Wavelet Packet Transform (WPT)

Packets in 1d using WaveletPacket

class ptwt.WaveletPacket(data: Tensor | None, wavelet: Wavelet | str, mode: ptwt.constants.ExtendedBoundaryMode = 'reflect', maxlevel: int | None = None, axis: int = -1, orthogonalization: ptwt.constants.OrthogonalizeMethod = 'qr')

Implements a single-dimensional wavelet packet transform.

Create a wavelet packet decomposition object.

The packet tree is initialized lazily, i.e. a coefficient is only calculated as it is retrieved. This allows for partial expansion of the wavelet packet tree.

Parameters:

• data (torch.Tensor, optional) – The input time series to transform. By default the last axis is transformed. Use the axis argument to choose another dimension. If None, the object is initialized without performing a decomposition.

• wavelet (Wavelet or str) – A pywt wavelet compatible object or the name of a pywt wavelet. Refer to the output from pywt.wavelist(kind='discrete') for possible choices.

• mode – The desired mode to handle signal boundaries. Select either the the sparse-matrix backend (boundary) or a padding mode. See ptwt.constants.ExtendedBoundaryMode. Defaults to reflect.

• maxlevel (int, optional) – Value is passed on to transform(). The highest decomposition level to compute. If None, the maximum level is determined from the input data shape. Defaults to None.

• axis (int) – The axis to transform. Defaults to -1.

• orthogonalization – The orthogonalization method to use in the sparse matrix backend, see ptwt.constants.OrthogonalizeMethod. Only used if mode equals boundary. Defaults to qr.

Changed in version 1.10: The argument boundary_orthogonalization has been renamed to orthogonalization.

Raises:

NotImplementedError – If the selected orthogonalization mode is not supported.

Example

>>> import torch, pywt, ptwt
>>> import numpy as np
>>> import scipy.signal
>>> import matplotlib.pyplot as plt
>>> t = np.linspace(0, 10, 1500)
>>> w = scipy.signal.chirp(t, f0=1, f1=50, t1=10, method="linear")
>>> wp = ptwt.WaveletPacket(data=torch.from_numpy(w.astype(np.float32)),
>>>     wavelet=pywt.Wavelet("db3"), mode="reflect")
>>> np_lst = [wp[node] for node in wp.get_level(5)]
>>> viz = np.stack(np_lst).squeeze()
>>> plt.imshow(np.abs(viz))
>>> plt.show()

__getitem__(key: str) → Tensor

Access the coefficients in the wavelet packets tree.

Parameters:

key (str) – The key of the accessed coefficients. The string may only consist of the chars a and d where a denotes the low pass or approximation filter and d the high-pass or detail filter.

Returns:

The accessed wavelet packet coefficients.

Raises:

• ValueError – If the wavelet packet tree is not initialized.

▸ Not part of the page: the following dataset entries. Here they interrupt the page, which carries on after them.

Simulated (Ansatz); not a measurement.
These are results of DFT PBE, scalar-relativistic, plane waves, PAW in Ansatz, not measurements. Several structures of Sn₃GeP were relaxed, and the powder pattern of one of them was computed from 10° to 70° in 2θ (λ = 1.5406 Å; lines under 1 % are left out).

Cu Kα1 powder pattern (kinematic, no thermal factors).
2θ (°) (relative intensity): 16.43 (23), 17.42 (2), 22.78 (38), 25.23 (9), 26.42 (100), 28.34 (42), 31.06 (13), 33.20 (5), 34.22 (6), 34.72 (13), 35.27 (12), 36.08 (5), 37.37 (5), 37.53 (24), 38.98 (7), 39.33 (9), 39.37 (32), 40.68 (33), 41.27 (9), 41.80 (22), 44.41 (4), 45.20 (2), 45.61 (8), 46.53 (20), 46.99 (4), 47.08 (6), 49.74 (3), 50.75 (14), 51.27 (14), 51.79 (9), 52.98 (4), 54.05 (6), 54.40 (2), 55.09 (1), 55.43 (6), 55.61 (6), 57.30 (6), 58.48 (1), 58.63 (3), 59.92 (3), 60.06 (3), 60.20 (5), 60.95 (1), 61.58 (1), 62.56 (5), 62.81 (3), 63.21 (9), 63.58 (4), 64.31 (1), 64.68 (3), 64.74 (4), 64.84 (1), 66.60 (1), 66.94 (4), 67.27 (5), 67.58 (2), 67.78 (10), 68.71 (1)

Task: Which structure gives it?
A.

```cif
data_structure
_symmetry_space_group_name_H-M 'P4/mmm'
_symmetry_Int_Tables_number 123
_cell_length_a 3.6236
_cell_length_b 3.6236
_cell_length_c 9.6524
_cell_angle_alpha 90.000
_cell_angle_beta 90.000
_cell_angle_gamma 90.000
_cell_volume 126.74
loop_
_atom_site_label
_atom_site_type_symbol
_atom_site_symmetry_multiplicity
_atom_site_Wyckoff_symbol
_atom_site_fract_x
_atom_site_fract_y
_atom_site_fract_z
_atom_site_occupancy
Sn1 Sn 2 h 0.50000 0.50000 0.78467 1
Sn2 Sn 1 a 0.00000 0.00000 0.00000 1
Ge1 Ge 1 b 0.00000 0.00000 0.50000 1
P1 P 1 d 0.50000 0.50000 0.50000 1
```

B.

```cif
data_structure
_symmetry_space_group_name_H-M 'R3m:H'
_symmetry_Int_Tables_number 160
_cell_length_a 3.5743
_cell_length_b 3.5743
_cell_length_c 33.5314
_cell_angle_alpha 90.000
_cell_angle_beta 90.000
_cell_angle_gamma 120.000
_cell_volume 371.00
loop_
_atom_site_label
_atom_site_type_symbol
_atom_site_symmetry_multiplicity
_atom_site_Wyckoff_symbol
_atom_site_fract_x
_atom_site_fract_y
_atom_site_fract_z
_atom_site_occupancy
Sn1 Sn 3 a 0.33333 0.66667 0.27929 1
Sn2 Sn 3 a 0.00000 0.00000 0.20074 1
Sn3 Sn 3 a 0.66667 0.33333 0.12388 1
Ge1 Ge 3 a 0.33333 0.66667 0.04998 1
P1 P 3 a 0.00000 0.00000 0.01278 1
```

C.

• KeyError – If no wavelet coefficients are indexed by the specified key and a lazy initialization fails.

static get_level(level: int, order: Literal['freq', 'natural'] = 'freq') → list[str]

Return the paths to the filter tree nodes.

Parameters:

• level (int) – The depth of the tree.

• order – The order the paths are in. See ptwt.constants.PacketNodeOrder. Choose from frequency order (freq) and natural order (natural). Defaults to freq.

Returns:

A list with the paths to each node.

Raises:

ValueError – If order is neither freq nor natural.

initialize(keys: Iterable[str]) → None

Initialize the wavelet packet tree partially.

Parameters:

keys (Iterable[str]) – An iterable yielding the keys of the tree nodes to initialize.

reconstruct() → WaveletPacket

Recursively reconstruct the input starting from the leaf nodes.

Reconstruction replaces the input data originally assigned to this object.

Note

Only changes to leaf node data impact the results, since changes in all other nodes will be replaced with a reconstruction from the leaves.

Example

>>> import numpy as np
>>> import ptwt, torch
>>> signal = np.random.randn(1, 16)
>>> ptwp = ptwt.WaveletPacket(torch.from_numpy(signal), "haar",
>>>     mode="boundary", maxlevel=2)
>>> # initialize other leaf nodes
>>> ptwp.initialize(["ad", "da", "dd"])
>>> ptwp["aa"] = torch.zeros_like(ptwp["ad"])
>>> ptwp.reconstruct()
>>> print(ptwp[""])

Raises:

KeyError – if any leaf node data is not present.

transform(data: Tensor, maxlevel: int | None = None) → WaveletPacket

Lazily calculate the 1d wavelet packet transform for the input data.

The packet tree is initialized lazily, i.e. a coefficient is only calculated as it is retrieved. This allows for partial expansion of the wavelet packet tree.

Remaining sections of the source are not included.